The authors discussed a CREDO study that found low-income and ELL students in charter schools outperformed students in traditional district schools, but without a randomized controlled experiment, an alternative explanation could be that families who sought out charter schools were more motivated (70).  Bifulco et al., who studied magnet schools, also listed motivation and parental support as potential confounding variables. Thus, the authors stress that although the findings may look promising for charter schools, it is unclear if charters are directly responsible for gains in student achievement or if the gains are due to other factors, such as family motivation.
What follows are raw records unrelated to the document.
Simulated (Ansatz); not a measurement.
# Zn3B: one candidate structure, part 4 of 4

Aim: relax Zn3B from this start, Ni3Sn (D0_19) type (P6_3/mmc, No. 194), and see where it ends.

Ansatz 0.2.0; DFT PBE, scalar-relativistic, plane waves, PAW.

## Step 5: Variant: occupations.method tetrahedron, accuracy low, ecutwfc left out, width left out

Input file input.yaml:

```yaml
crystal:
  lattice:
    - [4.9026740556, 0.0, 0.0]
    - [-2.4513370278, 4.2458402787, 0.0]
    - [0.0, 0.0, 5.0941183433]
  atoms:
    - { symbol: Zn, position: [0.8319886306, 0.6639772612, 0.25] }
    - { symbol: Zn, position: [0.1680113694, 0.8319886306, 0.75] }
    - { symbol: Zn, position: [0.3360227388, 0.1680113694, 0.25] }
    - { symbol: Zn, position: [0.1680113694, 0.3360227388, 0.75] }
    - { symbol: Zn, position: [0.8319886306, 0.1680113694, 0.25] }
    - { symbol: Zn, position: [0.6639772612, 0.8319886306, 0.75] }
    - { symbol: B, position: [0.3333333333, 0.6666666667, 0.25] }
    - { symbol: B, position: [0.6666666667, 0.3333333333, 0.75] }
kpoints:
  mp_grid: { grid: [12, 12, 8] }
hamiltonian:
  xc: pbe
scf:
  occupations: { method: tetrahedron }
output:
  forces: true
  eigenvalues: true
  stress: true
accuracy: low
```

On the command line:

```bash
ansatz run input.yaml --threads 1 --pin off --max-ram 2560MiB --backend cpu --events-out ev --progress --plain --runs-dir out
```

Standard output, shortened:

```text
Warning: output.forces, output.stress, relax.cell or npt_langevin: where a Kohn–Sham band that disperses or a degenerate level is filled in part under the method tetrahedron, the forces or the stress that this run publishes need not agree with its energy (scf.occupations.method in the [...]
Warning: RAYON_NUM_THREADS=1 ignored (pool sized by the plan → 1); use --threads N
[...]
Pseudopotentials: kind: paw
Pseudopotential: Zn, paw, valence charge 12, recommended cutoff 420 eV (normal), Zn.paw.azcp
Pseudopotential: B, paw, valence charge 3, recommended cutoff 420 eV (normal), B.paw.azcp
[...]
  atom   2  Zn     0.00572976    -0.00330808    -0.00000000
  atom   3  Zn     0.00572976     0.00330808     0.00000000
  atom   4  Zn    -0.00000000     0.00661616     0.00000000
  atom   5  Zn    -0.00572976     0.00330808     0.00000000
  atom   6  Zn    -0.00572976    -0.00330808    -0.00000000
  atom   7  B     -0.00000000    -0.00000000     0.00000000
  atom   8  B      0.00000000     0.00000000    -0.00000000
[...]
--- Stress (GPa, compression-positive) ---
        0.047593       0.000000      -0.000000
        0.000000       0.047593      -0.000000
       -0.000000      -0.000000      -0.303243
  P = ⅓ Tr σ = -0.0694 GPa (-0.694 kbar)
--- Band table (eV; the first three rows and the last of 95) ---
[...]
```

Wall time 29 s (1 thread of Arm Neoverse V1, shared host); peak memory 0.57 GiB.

An IES study controlled for family motivation by comparing students admitted to charter schools by random lottery with students who applied but were not admitted. The authors explain that although this may eliminate the concern with the CREDO study about family motivation, peer influence is still a potential bias, with lottery winners surrounded by classmates from similarly motivated families, while lottery losers are educated with many peers who did not apply to a choice school, and hence may not be as motivated (72). Again, as in Bifulco et al.’s analyses, we cannot determine if the school is directly responsible for improving student achievement or if another factor is driving the relationship.

The authors also discussed KIPP, a charter organization that emphasizes tough love and boasts demanding expectations (78). This program undoubtedly uses many of the strategies explained by Welner to influence student enrollment, including the “bum steer,” by driving away ELL and special needs students from applying with their tough love mentality. KIPP also makes use of Welner’s “flunk or leave” tactic, and only students that survive the demanding expectations remain by high school, as KIPP does not replace students who leave. Although KIPP students have shown substantial academic gains, when KIPP took over a regular, high-poverty public school, serving a non self-selected population, the program failed, indicating that the academic achievement at KIPP may be due to the high motivation levels of the students, and not the charter program itself.

The authors highlight the self-selection biases that make it difficult to definitively state that charter schools cause gains in student achievement. It is possible that influence of parental motivation and peers may be driving the apparent improvement among charter school students. Additionally, a close look at the KIPP organization indicates that student achievement may in fact be due to the types of students the school enrolls than the actual school itself. Is it the quality of instruction or the students who choose to enroll that make charter schools successful? Can these self-selection biases ever be completely controlled for?